Cutting Up PDFs

ufgraymatter · May 13, 2024, 11:00pm

Hey there,

I’m not looking for “split a 2 page PDF into 2 one-page PDFs.” I’m looking for the ability to define splitting a PDF into custom images or PDFs. For example. If I have a 10 page PDF, the 1st page needs to be cut at 3" down all the way across, and then again 4 more inches down, etc.

This is for custom reports that are created that I need to manipulate and import into other documents.

Thoughts on this? I know I could figure out a more “manual” way to do this with Keyboard Maestro simulating doing the work, but wondering if there was a more advanced tool out there!

sylumer · May 14, 2024, 6:06am

You could…

Split the PDF into separate pages using QPDF. Doing so then allows you to process each page as a separate file and so individually for other command line tools.
Process each page PDF using ImageMagick to convert it into an image. Images are much more convenient to deal with for cropping and inserting elsewhere. You can skip and page you don’t wish to use content from.
Then for each image, use ImageMagick to crop the image based on the appropriate coordinates and size, based on the size of the image produced in the previous step. You can specify different details for each page/image, so this k of it more as a sequence of instructions than a loop - because you are varying what to do with each page.

This could all be scripted via a shell script so you pass in the location of the PDF (or hard code it in the script) and then you can perform the required operations in sequence based on the generated file names and your knowledge of what crops you want to make.

Hope that helps.

ufgraymatter · May 14, 2024, 12:32pm

awesome! I will explore that. Sounds like a great way to do it

ufgraymatter · May 14, 2024, 7:08pm

Alright! I have it working. Just need to go page by page and pull coordinates to give to ImageMagick.

Next question. These images need to be added to a word document in specific places. Any thoughts on that?

sylumer · May 14, 2024, 8:18pm

Depends on your other existing content, but you could generate a Markdown/HTML/LaTeX format file with the images inserted and then pass it into Pandoc to generate the Word document from plain text source files and images.

If you need to work with an existing document (e.g. Because it has a live Excel Chart embedded in it) I’d hope to leverage bookmarks or unique placeholder text and some Word scripting (probably AppleScript) to carry out a set of content insertions or replacements.

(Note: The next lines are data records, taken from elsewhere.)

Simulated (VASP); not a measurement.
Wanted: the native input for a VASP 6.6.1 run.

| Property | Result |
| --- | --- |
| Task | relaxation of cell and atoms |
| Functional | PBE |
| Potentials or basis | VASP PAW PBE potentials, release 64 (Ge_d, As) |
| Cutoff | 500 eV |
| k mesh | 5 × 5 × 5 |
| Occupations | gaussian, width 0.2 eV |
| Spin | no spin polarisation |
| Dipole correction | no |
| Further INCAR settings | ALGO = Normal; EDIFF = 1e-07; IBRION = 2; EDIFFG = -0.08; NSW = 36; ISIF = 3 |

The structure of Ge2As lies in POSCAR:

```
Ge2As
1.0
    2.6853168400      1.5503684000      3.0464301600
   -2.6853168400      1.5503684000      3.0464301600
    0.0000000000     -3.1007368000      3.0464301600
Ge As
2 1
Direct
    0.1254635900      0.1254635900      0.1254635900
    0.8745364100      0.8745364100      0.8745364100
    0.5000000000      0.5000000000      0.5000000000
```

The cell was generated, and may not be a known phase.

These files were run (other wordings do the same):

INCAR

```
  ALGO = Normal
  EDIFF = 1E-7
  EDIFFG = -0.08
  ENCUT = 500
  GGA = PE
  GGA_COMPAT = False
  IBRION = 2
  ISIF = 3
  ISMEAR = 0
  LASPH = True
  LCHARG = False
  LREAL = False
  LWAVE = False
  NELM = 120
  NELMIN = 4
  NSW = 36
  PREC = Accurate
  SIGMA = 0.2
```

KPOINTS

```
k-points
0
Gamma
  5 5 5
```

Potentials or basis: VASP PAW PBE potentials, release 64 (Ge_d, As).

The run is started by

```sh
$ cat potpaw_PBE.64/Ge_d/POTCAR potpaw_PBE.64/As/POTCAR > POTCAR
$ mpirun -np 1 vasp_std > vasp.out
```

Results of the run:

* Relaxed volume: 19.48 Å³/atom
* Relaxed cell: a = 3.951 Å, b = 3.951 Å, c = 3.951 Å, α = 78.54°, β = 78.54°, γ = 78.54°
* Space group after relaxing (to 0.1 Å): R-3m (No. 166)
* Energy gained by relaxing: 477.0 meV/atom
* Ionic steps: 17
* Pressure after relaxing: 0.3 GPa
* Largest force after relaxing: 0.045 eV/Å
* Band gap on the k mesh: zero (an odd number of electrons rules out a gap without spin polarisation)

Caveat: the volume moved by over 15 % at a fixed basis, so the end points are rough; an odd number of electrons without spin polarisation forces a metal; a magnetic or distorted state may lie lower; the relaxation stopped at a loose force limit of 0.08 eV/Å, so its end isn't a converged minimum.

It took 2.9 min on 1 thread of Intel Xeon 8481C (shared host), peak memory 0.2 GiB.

While I love Keyboard Maestro, it would be my last option to build a macro to do the insertions by carrying out human interactions on the Mac. Thesr interactions are simply never as reliable as the fully script driven automations because they can succumb to timing issues and similar external factors that just nudge it off course enough to fail.

ufgraymatter · May 14, 2024, 10:32pm

Love the suggestions. I’ll explore those. Thank you!

gluebyte · May 15, 2024, 7:52am

This shortcut also splits, converts, crops (at different height each), and saves https://www.icloud.com/shortcuts/96fff72c620946e7adc800a7edaa1b99

sylumer · May 15, 2024, 11:31am

I think you would need to keep in mind the following for using Shortcuts for this.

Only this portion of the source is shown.